August 6, 2012 | 10:36 am

From left: Sudan's Rabah Yousif, Russia's Pavel Trenikhin, Trinidad and Tobago's Lalonde Gordon and Australia's Steven Solomon in the men's 400m semi-final London Olympics on Aug. 5. Photo by REUTERS/David Gray

From left: Sudan's Rabah Yousif, Russia's Pavel Trenikhin, Trinidad and Tobago's Lalonde Gordon and Australia's Steven Solomon in the men's 400m semi-final London Olympics on Aug. 5. Photo by REUTERS/David Gray

Australian sprinter Steven Solomon qualified for the Olympics 400 meters final with a second consecutive personal best time.

Solomon, 19, who only took up professional sprinting in 2009, finished third in his semifinal heat on Sunday in London, but his time of 44.97 was good enough to advance to Monday’s final. He was seventh among the eight qualifiers

With the top two qualifying automatically for the final, the former Maccabi soccer star had an agonizing wait to see if his time was good enough to make the final.

“I’m absolutely stoked,”  Solomon told the media after the race. “I came into the race really nervous. I really wanted to make the final. I really believed in myself and when I crossed the line, I saw that I had broken the 45 [second] barrier.

“Two personal bests in two days. I am just really looking forward to the final and giving it absolutely everything I have for myself and my country.”

Solomon’s coach, Ukranian immigrant Fira Dvoskina, was elated as she watched the race live in Sydney.
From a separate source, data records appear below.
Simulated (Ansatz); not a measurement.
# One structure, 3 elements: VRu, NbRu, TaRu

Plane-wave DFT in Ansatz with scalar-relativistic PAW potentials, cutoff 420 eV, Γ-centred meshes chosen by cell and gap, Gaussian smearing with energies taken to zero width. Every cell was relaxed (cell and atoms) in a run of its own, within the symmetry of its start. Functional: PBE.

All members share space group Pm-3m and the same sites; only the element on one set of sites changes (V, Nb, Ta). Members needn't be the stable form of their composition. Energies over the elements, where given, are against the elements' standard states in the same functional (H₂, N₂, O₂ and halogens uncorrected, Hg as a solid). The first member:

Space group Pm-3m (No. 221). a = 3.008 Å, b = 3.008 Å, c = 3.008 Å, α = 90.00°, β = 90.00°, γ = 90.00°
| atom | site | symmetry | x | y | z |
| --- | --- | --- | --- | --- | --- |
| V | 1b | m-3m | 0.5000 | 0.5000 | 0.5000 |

“We talked yesterday on Skype and I told him what mistakes he made when he ran the heat and he said he’ll fix it,” she told JTA. “He ran 44.97—I cannot believe it.”

Dvoskina said his goal is to run 44.80 in the final, but she is not sure that’ll be good enough to win a medal.

“It doesn’t matter,” she said. “Australia has not had a male 400 meters runner in the Olympic final for a very long time. He is one of the top eight runners in the world.”

Harry Procel, a Maccabi Australia veteran who is in London at the Olympic Stadium with the Solomon family, told JTA that Solomon “did brilliantly to win his heat.”

“He ran a beautifully controlled race and handled the pressure with aplomb,” Procel said.

A day earlier Solomon, in his Olympics debut, won his heat to reach the semifinals in a time of 45.18, also a personal best. He defeated the defending Olympic champion Lashawn Merritt, who pulled up with a hamstring injury, and finished eighth fastest in the seven heats.

His previous best of 45.52 had come three weeks ago at the World Junior Championships in Barcelona. Based on the performance, Athletics Australia had selected Solomon, the captain of the junior soccer team at the 2009 Maccabiah Games, ahead of veteran John Steffensen, a black sprinter of South African descent who alleged racial discrimination. It sparked a bitter race row in which Solomon was unwittingly in the middle.